Friday, August 27, 2010

Aquinas, father of socialism

Now, according to the natural order instituted by divine providence, material goods are provided for the satisfaction of human needs. Therefore the division and appropriation of property, which proceeds from human law, must not hinder the satisfaction of man's necessity from such goods. Equally, whatever a man has in superabundance is owed, of natural right, to the poor for their sustenance. So Ambrosius says, and it is also to be found in the Decretum Graziani "The bread which you withhold belongs to the hungry; the clothing you shut away, to the naked; and the money you bury in the earth is the redemption and freedom of the penniless."

This is my favorite bit from Singer's "Famine, Affluence, and Morality", but it's not Singer. It's St. Thomas Aquinas. I guess that means that Catholicism is socialism.

UPDATE
Somehow this gets lost in translation. No, I don't think the passage above is any sort of evidence that Aquinas is advocating socialism. He's advocating "socialism", which, as far as I can tell, is not socialism but basically stuff that Beck doesn't like. So, it's more like goodness.

9 comments:

Degenerate & Close Personal Friend said...

That is also my favorite bit of FAM! Particularly effective when teaching the paper to kids at Catholic universities. . . but works elsewhere too.

Anonymous said...

Erm, maybe it's just me, but you seem to be making something like the following inference:

We ought to do X. Therefore, the state ought to do X.

But that hardly follows. Even if one agrees with Aquinas (and Jesus!) that we have serious obligations to the material needs of our fellow humans, nothing at all follows about the role of the *state* in discharging those obligations. To make any such inference is to be blind to the many options in the private sector. Like, you know, for example, maybe the church, with which Aquinas was well familiar.

I worry that this blind spot is what leads many people toward the left side of the political spectrum. "Something must be done! Therefore, the government should do something."

Anonymous said...

And, btw, the following bit only says that the state should not HINDER us discharging our obligations to our fellow humans. It doesn't say that the state should actively bring it about that we discharge our obligations:

"the division and appropriation of property, which proceeds from human law, must not hinder the satisfaction of man's necessity from such goods."

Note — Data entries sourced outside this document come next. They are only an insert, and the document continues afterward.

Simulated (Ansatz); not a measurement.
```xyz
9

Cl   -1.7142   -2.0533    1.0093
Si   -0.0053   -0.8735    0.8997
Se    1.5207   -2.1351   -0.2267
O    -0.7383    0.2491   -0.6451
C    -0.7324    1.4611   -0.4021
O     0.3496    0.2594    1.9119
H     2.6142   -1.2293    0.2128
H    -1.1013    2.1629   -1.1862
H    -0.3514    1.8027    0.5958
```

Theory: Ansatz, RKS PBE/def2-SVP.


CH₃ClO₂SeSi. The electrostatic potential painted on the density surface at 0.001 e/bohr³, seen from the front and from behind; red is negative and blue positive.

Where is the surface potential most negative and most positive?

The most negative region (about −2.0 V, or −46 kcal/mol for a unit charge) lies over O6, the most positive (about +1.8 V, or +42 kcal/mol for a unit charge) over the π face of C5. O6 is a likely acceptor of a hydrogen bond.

So, no, Aquinas is not the father of socialism. But that you think so tells us much about you, and the hasty inferences you're prone to make with respect to politics. ;-)

Matt said...

This is an interesting bit from Aquinas, but I'm skeptical that there's anything 'socialist' about it. In the context of the text, he's arguing that for someone in dire necessity to take from someone who has excess resources is not theft.
What, exactly, does this have to do with socialism?

Clayton said...

Dear Anon & Matt,

I thought the link to the Beck article would have made this clearer, but I don't think Aquinas is defending any form of socialism. Basically, I don't think he's doing it for the reasons you've stated _and_ I don't think he'd be doing it even if he advocated the use of the state to achieve ends he is telling us we ought to pursue. This was a poke at Beck.

Matt said...

Thanks for the clarification, Clayton, I didn't get a chance to follow the link.

Anonymous said...

Anon: The passage doesn't just say that we ought to give to the poor. It says that we *owe* what we have in abundance to them. That seems like a different claim. And the quote from Graziani explicitly says that the poor have property rights to these things. I'm not necessarily agreeing with Aquinas here, but these claims, if true, do provide grounds for state action - unlike the bare ought claim. At least, they do this if it's the state's business to secure our rights.

Anonymous said...

It is now incredibly obvious to me who Degenerate & Close Personal Friend is, but don't worry, your secret is safe with me.

What surprises me about this passage from Aquinas is that people are surprised by it. What do they think Aquinas is -- some defender of individualistic property rights? Where would anyone get this idea?

Brandon said...

Unfortunately, I'm pretty sure Beck would have no problem taking that next step; and more, no doubt, if Catholics weren't as populous as they are today. People like him didn't shy from calling Catholics Communists a couple of generations ago. Demagoguery never fundamentally changes.

On Anonymous's suggestion that Aquinas's statement here suggests state action, I'm not sure it does. The whole point arises because Aquinas (as in the passage here) holds that private property presupposes common use: everything is for everyone to use according to need. But he argues, on the basis of common use, that this common property (so to speak) is best taken care of by dividing up the responsibility for it; and this applies to distribution as well. The very next sentence after the quotation says that because there are so many in need that many different sources need to be used, the best thing is for people to be helped by the initiative of the property-holders, except in the case of urgent emergencies.

On the other hand, since Aquinas doesn't think that the purpose of the government is to secure rights but the broader end of making people virtuous to the limited extent this can be done by external sanction without causing serious problems, there is room for quite a bit of government intervention on his view, for other reasons.